Politics in ‘crisis’ following historic election

ROME – Large electoral gains for the Five Star Movement and the League left Italian politics reeling on Monday, with Giovanni Orsini of Luiss University describing the vote as “a crisis of the political establishment” in comments to the foreign press in Rome.

 The Five Star Movement are set to become the largest party in Italy’s Parliament with over 30 percent of the vote. The anti-establishment party were particularly strong in the south, with some predicting that they might even win all 61 colleges in areas such as Sicily.

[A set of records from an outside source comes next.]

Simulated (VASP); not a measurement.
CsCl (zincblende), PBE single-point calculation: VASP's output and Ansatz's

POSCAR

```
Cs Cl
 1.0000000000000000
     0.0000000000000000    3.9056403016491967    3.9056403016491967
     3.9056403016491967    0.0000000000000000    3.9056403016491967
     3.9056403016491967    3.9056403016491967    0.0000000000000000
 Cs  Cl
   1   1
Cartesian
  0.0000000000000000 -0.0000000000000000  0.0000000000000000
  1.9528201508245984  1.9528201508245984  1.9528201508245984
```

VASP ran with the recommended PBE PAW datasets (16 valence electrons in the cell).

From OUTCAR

 Luigi Di Maio described M5S as “the pivot” of these elections. “M5S is the first party,” he noted, “we are the centre around which everyone will have to rotate.”

 But Beppe Grillo, the comedian who founded M5S sounded a cautionary note, calling Di Maio and his team “good guys” but asking them not “to make deals just now. Stay strong and don’t change.” 

 Support for the League also grew significantly, with projections placing their share at just over 17 percent of the vote. According to La7’s predictions the far-right party will be a mere 1.5 percent behind the PD, with Forza Italia falling surprisingly short at 14.1 percent of the vote.

 The League’s Matteo Salvini and Forza Italia’s Silvio Berlusconi have been shadowboxing throughout the campaign over who would be the party to advance a prime-ministerial candidate for the right-wing coalition.

 However, the decisive result for the League puts Salvini in the driving seat, who reacted early on Monday morning by stating that “The Italians had decided.” He also dismissed the idea that the M5S would be the first port of call for President Sergio Mattarella in forming a new Italian government, saying that the “team of government is the centre-right.”

 Comparing the League and M5S, Professor Orsini stated that the former had a “very clear identity” of nationalism and calling for greater sovereignty. However, he believed that M5S remained more “complicated” since theirs is a “populism that denies the distinction between left and right and is an anti-establishment movement that is against the political elite.”

 This result, Professor Orsini believed, was “very interesting, very new and very worrying.” Asked to compare the result with similar populism in France, Professor Orsini said he believed that the “wave was stronger in Italy.”

 Amongst the political elites to have suffered was Silvio Berlusconi, whose Forza Italia party fell short of expectations, garnering only around 14 percent of the vote.

 The aging Cavaliere suggested that he had been punished for not being able to stand as a candidate himself. However, Professor Orsini speculated that the vote could mean “the beginning of the end” for the 81-year-old leader who has dominated Italian politics for over twenty years. “For the electorate,” Orsini argued, “it seems like Salvini is the future and Berlusconi is the past.”

 The heaviest defeats, however, fell on the left of the political spectrum, with the Democratic Party slumping to less than 20 percent of the total vote. The result will pile the pressure on Matteo Renzi as party secretary, with reports emerging on Monday afternoon that he was set to resign.

 Likewise, questions will be asked of Pietro Grasso’s breakaway Liberi and Uguali (LeU) party, which split from the PD at the end of last year. Having polled consistently around the five percent mark throughout the campaign, LeU may only scrape into parliament with just over three percent of the vote.

 A similar story was recorded for Emma Bonino’s +Europa, one of the only parties to press an explicitly pro-European agenda. They look unlikely to meet the three percent minimum required to enter Parliament, though Bonino claimed her campaign had “connected” with many young people.    

 March 23 is the next milestone in the parliamentary calendar, when representatives will meet to elect presidents of both the Senate and the Chamber. According to La Stampa, M5S would look to cut a deal with the left of Italian politics before exploring other options.

 La Stampa’s editor, Maurizio Molinari, argued that “this vote redesigns the historic idea of right and left” and that “for the first time in Europe anti-system forces have won.”

 It remains to be seen, nonetheless, if Italy’s nascent populism can work its way to a parliamentary majority in the coming days and weeks, or whether Italy’s traditional political parties can find a deal that sees them return to power.